Tuesday, August 11, 2009

Awareness of Reality Seen as Doomsaying

A rational people would look at the title of this short essay and think it's a sci-fi piece describing an alternate bizarro universe.

A rational people would examine the facts--the assembled evidence and the veracity of the people presenting it--and use that as a basis for both determining appropriate action and the timeframe necessary to implement said action.

Because time is running out and things are getting worse. It should be obvious the manner in which we're going about our attempts to institute change isn't working, so we should re-evaluate proposed action plans.

Instead, we have somehow fooled ourselves into thinking that we will cause irreparable damage to tender, fragile psyches by pointing out that someone's actions will either not deliver the intended results, or will actually cause more harm. We have what resembles the attitude of too many modern parents, "Oh, isn't that cute, he's trying so hard" as the toddler destroys instead of saying "No" and taking the hammer away.

It appears that what may be happening is that the possible loss of a few modern "conveniences" as we run up against peak oil, peak soil, peak water, peak money and peak life is being equated with doom and gloom, as we glibly ignore the actual negative consequences of these conveniences. Or we spend inordinate amounts of time and energy attempting to find loopholes to continue the status quo instead of figuring out other ways to meet our needs or even seriously analyze whether those are real or manufactured needs in the first place. We want the economy to return to normal, when "normal" is what has caused the myriad global crises we face. We rationalize and excuse inaction, inappropriate action or compromise as we steadfastly ignore the improvements to quality of life from proposed alternatives that systemically challenge the fundamentals of the status quo such as reconnecting with nature and relocalizing our lifestyles, organizations, and communities. What this all mainly demonstrates to me is a lack of imagination. The main "convenience" we seem to be protecting is not having to think too hard about any of this.

It's like the oil company executives who say we won't actually hit peak oil until we run out of technology. Forget about climate and/or exploitation of people and nature and/or the known laws of physics and/or true human nature when freed from the shackles of dominator hierarchies.

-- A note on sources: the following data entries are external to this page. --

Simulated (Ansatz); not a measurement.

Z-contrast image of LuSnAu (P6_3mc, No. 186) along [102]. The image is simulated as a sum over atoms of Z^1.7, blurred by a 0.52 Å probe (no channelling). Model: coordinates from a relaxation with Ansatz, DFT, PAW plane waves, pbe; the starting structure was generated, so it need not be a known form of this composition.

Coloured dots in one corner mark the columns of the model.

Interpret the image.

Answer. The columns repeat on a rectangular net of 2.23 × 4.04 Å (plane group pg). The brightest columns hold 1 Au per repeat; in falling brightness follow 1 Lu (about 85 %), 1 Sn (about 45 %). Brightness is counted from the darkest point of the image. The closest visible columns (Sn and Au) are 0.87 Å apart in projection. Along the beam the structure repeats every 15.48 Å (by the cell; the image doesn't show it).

The liberal, NewAge mindset that every view is equally valid is actually a sign of moral decay. It is a sign of a society that has lost its way; that has abandoned its soul because it has disconnected it from its sustaining and nurturing source. Spending a weekend at a grief workshop while pretending to be a nature spirit isn't going to overcome this. In fact, the likelihood of doing so seems to be inversely proportional to the number of books published on the subject.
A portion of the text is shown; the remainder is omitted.